The official gave a 20-minute address at the National Archive that was surmised with three words, “Today I apologize.”

Many did not want him to give the apology just yet.

Barryl Biekman, chair of the Netherlands-based National Platform for Slavery Past and Black Dutch woman, asked the question, “Why the rush?”

She and other activists would have preferred the Prime Minister had waited until July 1, when the country is set to celebrate the 160th anniversary of abolishing the practice of slavery on its land and territories.

Similar to America’s Juneteenth story, enslaved people of African descent were forced to continue to work on plantations years after the institution’s official end, leaving many to recognize it as the 150th anniversary, a marker when undoubtedly all Black people in the country were considered free.

The Dutch first became involved in the trans-Atlantic slave trade in the late 1500s. By the 1600s, the Netherlands was a major trader, with the Dutch West India Company becoming the largest trans-Atlantic slave trader, according to Karwan Fatah-Black, an expert in Dutch colonial history and an assistant professor at Leiden University.

Biekman and others took the issue to court a week earlier with hopes of blocking Rutte’s remarks, but were unsuccessful.

In his speech, Rutte made mention of the conflicting approaches to the delivery of the apology, recognizing his own urgency might be perceived as dishonoring the wishes of people of African descent fighting for equity and equality.

“We know there is no one good moment for everybody, no right words for everybody, no right place for everybody,” he said.

For him, it is a radical reversal. In the past, Rutte stated he believed giving an apology would polarize the society and spotlight its shameful history.

It would also make them have to reconsider their involvement with countries like Suriname and former colonies that make up the Kingdom of the Netherlands, including Aruba, Curacao, and Sint Maarten, and additionally the three Caribbean islands that are officially special municipalities in the Netherlands, Bonaire, Sint Eustatius, and Saba.

With his formal apology, the prime minister addressed those occupations and what this means for the European nation and its citizens’ future.

In the past, the Dutch government has expressed deep regret for the nation’s participation in slavery but has never issued a formal apology. Now he and his colleagues in Parliament have evolved, and a majority of the members support the issuing of the apology.

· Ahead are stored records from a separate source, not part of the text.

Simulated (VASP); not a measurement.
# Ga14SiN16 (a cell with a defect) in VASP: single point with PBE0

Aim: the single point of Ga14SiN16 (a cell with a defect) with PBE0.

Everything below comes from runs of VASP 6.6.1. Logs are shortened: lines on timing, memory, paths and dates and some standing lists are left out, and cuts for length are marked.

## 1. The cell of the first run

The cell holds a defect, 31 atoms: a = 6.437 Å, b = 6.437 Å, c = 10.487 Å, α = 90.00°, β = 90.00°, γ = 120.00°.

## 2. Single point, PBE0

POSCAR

Much of the evolution has been prompted by social movements originally sparked in the United States like Black Lives Matter and the summer of civil unrest connected to the deathss of George Floyd, Breonna Taylor, and Ahmaud Arbery.

The public sorry is also a response to a government-appointed advisory board report published in 2021 that recommended the Netherlands apologizes and recognizes the slave trade and slavery from the 17th century until abolition “happened directly or indirectly under Dutch authority were crimes against humanity.”

Further pointing to the institutional racism in the Netherlands and saying it “cannot be seen separately from centuries of slavery and colonialism and the ideas that have arisen in this context.”

Denmark, France, the United Kingdom and the European Parliament have either apologized or made an officially recognition that slavery and the slave trade were crimes against humanity. Moreover, on behalf of the Roman Catholic Church, former Pope John Paul II issued an apology in 1985 for the church’s role in slavery stretching as far back as the late 1400s and early 1500s.

Bartolomé de las Casas, a Dominican priest and missionary, in his book the “Short Account of the Devastation of the West Indies,” detailed how the church sanctioned slavery and used the enslavement of native people to almost wipe out the indigenous populations on Hispaniola, Cuba and other islands and brought in African bondsman to do labor and repopulate the lands in the 16th century.

The former pope said, “Christians were to always look at the man who is in need, on the side of the road, is their brother, their neighbor. In the course of history, men belonging to Christian nations did not always do this, and we ask pardon from our African brothers who suffered so much because of the trade in Blacks.”

The United States, though not a European nation, has also officially apologized for slavery in 2008, according to the Smithsonian. While the apology, introduced as a resolution to congress by Rep. Steve Cohen (D-Tenn), was symbolic, the country had never officially apologized for the perpetuation of slavery and Jim Crow.

Euro News reports Almaz Teffera, a researcher on racism in Europe for Human Rights Watch, said the Dutch apology was “a big deal”, and “an important first step” that “will also lay the path for accountability of the Netherlands” and allow for some “healing for the descendants.”

Tefflera continued, “You could say that obviously, this apology comes 150 years too late since the abolition of slavery, but it is nevertheless a signal that things will change and change that will now need to be translated into action.”

“For an apology to really go as far as it should, it really requires a recognition that crimes have been committed during the colonial era and a true commitment also to repair these wrongs,” she continued. “Royal families also have their role to play and should similarly issue apologies.”

Teffera pushed, “The Dutch royalty should also issue an apology since they also profited from the Dutch slave trade and the argument that royal apologies would lead to polarization in society or other arguments against it, they just don’t hold up.”

A way to give flesh and meaning to the apology would be financial reparations to countries that used to be colonized by the Dutch (or other European nations) and to individuals who are descendants of the enslaved would be appropriate, she suggests. She also believes having a more accurate and honest representation of colonialism and slavery in school curricula would be a step forward.

The prime minister says the country has plans, starting on July 1, 2023, to memorialize slavery for a year. He said the country “will pause to reflect on this painful history. And on how this history still plays a negative role in the lives of many today.”